- From: Tab Atkins Jr. <jackalmage@gmail.com>
- Date: Wed, 23 May 2012 17:16:10 -0700
- To: "Kang-Hao (Kenny) Lu" <kennyluck@csail.mit.edu>
- Cc: Bjoern Hoehrmann <derhoermi@gmx.net>, WWW Style <www-style@w3.org>
On Mon, May 21, 2012 at 10:03 PM, Kang-Hao (Kenny) Lu
<kennyluck@csail.mit.edu> wrote:
> (12/05/22 9:14), Tab Atkins Jr. wrote:
>> [snip some theory about whether or not we should change the core grammar]
>>
>> We should reject changes that would break non-trivial amounts of
>> existing content. That's the only reasonable restriction that we can
>> operate under; anything else would mean that we're promoting
>> theoretical purity over improving the language for everyone else.
>
> While I more of less agree with the theory that changing for the better
> is a good thing, in this particular case, I disagree with the idea that
> putting $foo in the core grammar is actually "improving the language".
>
> In general, the effect of putting a prefixed identifier in the core
> grammar is that every time a character is tokenized, the tokenizer has
> to check to see if it is one of the prefixes and whether what follows is
> an identifier. This would mean that for fallback tokens like DELIM (i.e.
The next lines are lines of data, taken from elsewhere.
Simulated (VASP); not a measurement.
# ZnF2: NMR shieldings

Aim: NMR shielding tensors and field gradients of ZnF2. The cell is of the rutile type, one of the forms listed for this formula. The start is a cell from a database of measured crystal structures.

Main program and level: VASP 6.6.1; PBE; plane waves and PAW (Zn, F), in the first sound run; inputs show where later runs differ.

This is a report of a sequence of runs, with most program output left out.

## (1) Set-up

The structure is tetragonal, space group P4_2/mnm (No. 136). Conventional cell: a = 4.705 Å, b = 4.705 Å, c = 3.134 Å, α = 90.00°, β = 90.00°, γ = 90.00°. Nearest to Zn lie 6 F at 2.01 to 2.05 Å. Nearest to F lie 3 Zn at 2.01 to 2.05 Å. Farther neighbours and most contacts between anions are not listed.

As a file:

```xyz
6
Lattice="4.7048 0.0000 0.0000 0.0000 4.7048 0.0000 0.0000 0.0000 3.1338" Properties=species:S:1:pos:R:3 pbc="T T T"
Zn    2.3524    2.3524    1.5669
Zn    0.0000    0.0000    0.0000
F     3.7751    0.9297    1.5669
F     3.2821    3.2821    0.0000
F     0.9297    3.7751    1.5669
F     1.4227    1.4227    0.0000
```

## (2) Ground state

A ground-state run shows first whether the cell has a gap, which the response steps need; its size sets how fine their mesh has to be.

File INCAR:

> ':', '{', '}', ';'), a redundant check to see if it is a '$' is needed.
> IMHO, redundant checks are bad because, well, it's the user's computer
> that runs this redundant check.
Yes, it basically means adding an additional case to the data state
<http://dev.w3.org/csswg/css3-syntax/#data-state>.
If you don't handle that case in the tokenizer, you have to handle it
in the parser, so I don't see how there's an efficiency penalty.
I have no idea what you mean about fallback tokens.
> (12/05/22 5:30), Tab Atkins Jr. wrote:
>> Some further details - to handle $foo in the syntax, we'll either need
>> to add a VAR token to the grammar (defined identically to HASH but
>> with the $ character instead of #)
>
> Why identical to HASH but not ATKEYWORD? HASH needs {nmchar}+ becuase
> <color> needs it. Otherwise, nowhere in CSS allows an identifier to
> start with a number, including the ID selector:
>
> # A CSS ID selector contains a "#" immediately followed by the ID
> # value, which must be an identifier.
>
> (though I think this prose is quite crappy again in that it sounds like
> authoring conformance not UA conformance.)
Largely because it's just plain simpler. ^_^ Dealing with the
identifier rules is a pain in the ass. If you can just immediately
switch into looking for nmchar, though, it's great!
>> or accept that variables show up in the tokenizer as a $ DELIM
>> followed by an IDENT. The latter is suboptimal, though - it allows
>> comments between the $ and the foo, which sucks,
>
> Can you elaborate on why that sucks? Would anyone ever be confused by
> this? It seems like a theoretical concern to me.
Just because there's no reason a comment should go there. We should
have been much more strict in where we allowed comments originally.
If possible, I think we should engineer future things to avoid oddly
placed comments.
>> and it means we have to deal with the "first character of
>> an IDENT" detail, despite there being no ambiguity (HASH gets to avoid
>> all that and just use "nmchar+").
>
> Can you elaborate? What is the "first character of IDENT" detail? What's
> wrong by simply saying that $foo is "DELIM followed by an IDENT" (and
> add a "without intermediate whitespace" to avoid confusion).
>
> I think HASH is a notorious example. Even if, for example, "#1st" is a
> HASH, you still can't use it as a ID selector (tested with WebKit and
> Firefox, not sure about others).
The first character of an ident can only be a dash or a
letter/non-ascii/escape/underscore. If it's a dash, the second
character can only be a letter/non-ascii/escape/underscore; otherwise
it can be a nmchar (number/letter/non-ascii-escape/dash/underscore).
The rest of the characters can be nmchars.
> (So, please consider this an errata item:
>
> In Appendix G,
>
> change
>
> # simple_selector
> # : element_name [ HASH | class | attrib | pseudo ]*
> # | [ HASH | class | attrib | pseudo ]+
> # ;
>
> to
>
> | /*
> | * There is a constraint on the ID selector that the part after
> | * "#" should match an IDENT; e.g., "#abc" is OK, but "#1st" is not.
> | */
> | simple_selector
> | : element_name [ HASH | class | attrib | pseudo ]*
> | | [ HASH | class | attrib | pseudo ]+
> | ;
>
> like the comment above hexcolor. This should go into selector3 or 4 too.)
That, or change the validity of id selectors, whichever is web-compatible.
~TJ
Received on Thursday, 24 May 2012 00:17:00 UTC